AgroLens is a blog with a focus on Agriculture designed to serve up-to- date, quality and concise news on innovations, trends in the Agricultural Industry. It also focuses on Agric-business, Agric- jobs and entrepreneurship and seeks to address the dearth of quality and useful information in the Agricultural industry in Nigeria and Africa. The vision of the blog is to be the choice destination for those seeking qualitative news on Agriculture in Nigeria and also Africa. Welcome to our World!

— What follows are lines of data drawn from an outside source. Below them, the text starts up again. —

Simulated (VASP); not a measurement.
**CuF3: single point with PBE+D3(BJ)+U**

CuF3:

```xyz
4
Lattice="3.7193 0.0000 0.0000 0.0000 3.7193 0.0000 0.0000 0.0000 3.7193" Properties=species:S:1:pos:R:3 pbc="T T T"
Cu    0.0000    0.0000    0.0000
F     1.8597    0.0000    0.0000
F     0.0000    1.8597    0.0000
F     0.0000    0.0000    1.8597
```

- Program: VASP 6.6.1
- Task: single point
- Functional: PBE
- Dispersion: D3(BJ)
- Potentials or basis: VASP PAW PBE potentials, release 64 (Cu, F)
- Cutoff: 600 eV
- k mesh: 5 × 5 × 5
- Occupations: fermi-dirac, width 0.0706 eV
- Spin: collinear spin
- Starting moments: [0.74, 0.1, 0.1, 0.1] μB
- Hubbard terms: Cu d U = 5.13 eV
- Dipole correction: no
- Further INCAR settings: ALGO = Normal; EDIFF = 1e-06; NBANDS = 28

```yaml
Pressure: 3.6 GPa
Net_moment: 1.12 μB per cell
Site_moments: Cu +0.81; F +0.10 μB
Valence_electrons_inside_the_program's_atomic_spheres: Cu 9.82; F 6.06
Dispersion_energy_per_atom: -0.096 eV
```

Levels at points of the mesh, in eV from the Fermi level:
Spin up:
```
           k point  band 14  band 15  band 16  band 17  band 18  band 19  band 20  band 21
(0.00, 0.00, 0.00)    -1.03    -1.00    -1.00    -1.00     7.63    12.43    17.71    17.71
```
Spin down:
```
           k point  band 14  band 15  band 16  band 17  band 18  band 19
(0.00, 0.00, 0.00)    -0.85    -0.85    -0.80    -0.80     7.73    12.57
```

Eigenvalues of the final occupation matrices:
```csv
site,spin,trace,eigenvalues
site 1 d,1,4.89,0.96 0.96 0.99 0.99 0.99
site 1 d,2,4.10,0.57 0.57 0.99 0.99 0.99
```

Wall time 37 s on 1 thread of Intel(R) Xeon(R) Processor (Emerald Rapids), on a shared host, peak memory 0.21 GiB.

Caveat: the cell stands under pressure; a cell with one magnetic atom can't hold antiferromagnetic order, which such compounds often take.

Tuesday, November 26, 2013
Feeding Africa
After the agriculture heyday of 30 years ago, the
sector got scant attention, especially from African
presidents whose nations were well endowed
with natural resources, like oil-rich Nigeria. But
many African leaders are returning to a focus on
what their nations can grow.
Nigeria, for example, was once a major exporter
of groundnuts, or peanuts, cocoa and other
crops, and it was "food secure". It grew all its
people needed to eat. But last year Nigeria spent
over U.S.$70 billion importing food, including
products made from such crops as tomatoes
that can grow in abundance in Nigeria.
Nigeria's agriculture minister, Akinwumi Adesina,
whose doctorate from an American university is
in agricultural economics, is one of the new
leaders determined to reverse that food
dependence.
Nigeria, in order to build resilience and tackle food
insecurity through raising agricultural productivity
and food production, launched the Agricultural
Transformation Agenda in 2012. The overall goals
are to add 20 million metric tons of food to the
domestic food supply by 2015, create 3.5 million
jobs and to become a net exporter of food,
Adesina has said.
Calestous Juma, director of the Science,
Technology and Globalization Project at the Belfer
Center of Science and International Affairs at
Harvard University, said there is a "new
generation" of African leaders focusing on
agricultural transformation.
"Political leadership is a key driver of agricultural
investment in Africa," said Juma. "This should
now be followed by long-term national and
regional policies that guarantee consistency in
government commitment to agriculture. This is a
key role that the African Union can play by
maintaining focus on agricultural policy over the
next two decades."
Juma, author of the 2011 book "The New Harvest:
Agricultural Innovation in Africa"
has said that Africa, which has the largest share
of the world's uncultivated land, can feed itself in
a generation and be able to export products to
other regions of the world. But he said doing so
would require concerted investments in
infrastructure, technical training and creation of
regional as well as new international markets.
"Innovation in mobile communication, crop
insurance, post-harvest loss reduction and other
risk-reducing incentives will be essential for
raising agricultural productivity," Juma said. "But
the most important investments will be rural
infrastructure - power, roads, irrigation and
telecoms - and political commitment."
Last July, the Rockefeller Foundation hosted a
summit in Abuja, Nigeria, titled 'Realising the
Potential of Africa's Agriculture: Catalytic
Innovations for Growth", which brought together
agriculture and finance ministers, along with
other leaders from more than 23 African nations
to identify concrete ways to strengthen African
agricultural markets and 'value chains' to benefit
smallholder farmers.
The summit was part of a series of global
convenings hosted by the Foundation during its
centennial year.
Judith Rodin, president of the Rockefeller
Foundation, has said that across the continent
there has been a renewed commitment from
governments, non-governmental organisations
and the private sector to move agriculture from a
development challenge to a business opportunity.